A reconfiguration of cargo routes is underway as the trade war between the U.S. and China spills over globally, a logistics industry executive said.
“We’ve definitely seen an impact in certain trade routes,” said Alex Hungate, president and CEO of airport ground-handler and catering solutions provider SATS.
While there are “strong flows” between countries in the Association of Southeast Asian Nations and China, trade volumes in Greater China — which includes mainland China, Hong Kong, Macau and Taiwan — are “softer,” Hungate told CNBC’s “Squawk Box.”

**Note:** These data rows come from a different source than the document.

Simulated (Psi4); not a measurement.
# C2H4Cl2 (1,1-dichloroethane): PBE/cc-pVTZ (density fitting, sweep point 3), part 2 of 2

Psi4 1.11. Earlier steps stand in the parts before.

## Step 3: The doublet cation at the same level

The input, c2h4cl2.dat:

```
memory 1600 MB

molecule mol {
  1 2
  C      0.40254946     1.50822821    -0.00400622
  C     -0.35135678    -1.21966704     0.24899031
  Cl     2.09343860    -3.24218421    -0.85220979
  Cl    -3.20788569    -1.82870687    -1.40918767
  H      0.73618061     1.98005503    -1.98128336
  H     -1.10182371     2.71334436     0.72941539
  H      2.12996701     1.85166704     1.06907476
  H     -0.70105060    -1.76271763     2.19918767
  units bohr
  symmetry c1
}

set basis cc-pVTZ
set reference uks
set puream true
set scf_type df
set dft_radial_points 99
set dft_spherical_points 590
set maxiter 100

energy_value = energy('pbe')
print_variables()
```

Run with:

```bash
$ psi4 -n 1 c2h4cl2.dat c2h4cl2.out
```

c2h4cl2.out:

Listed on the Singapore Exchange, SATS operates in over 60 locations and 13 countries across Asia and the Middle East.
Overall, Greater China would be the most sensitive to the trade fracas, said Hungate.
Where air freight is concerned, Vietnam is a strong performer while trading hub Singapore is “holding up pretty well,” he said, adding that growth in India is also strong.
Hungate confirmed the phenomenon of “front-loading” — where exporters benefit from increased orders before tariffs hit — as he witnessed 300 Harley-Davidson bikes lined up at a freight terminal for shipping.
In October, Harley-Davidson Chief Financial Officer John Olin said the American motorcycle manufacturer was expecting to pay at least an additional $40 million this year to cover the costs of new tariffs across the world. Harley-Davidson is doing everything it can to minimize the impact of tariffs on its profits, he said.
Markets are now keeping their eyes on a much-touted meeting later this month between U.S. President Donald Trump and China President Xi Jinping at the G-20 in Buenos Aires, Argentina for any signs of easing tensions in the trade war.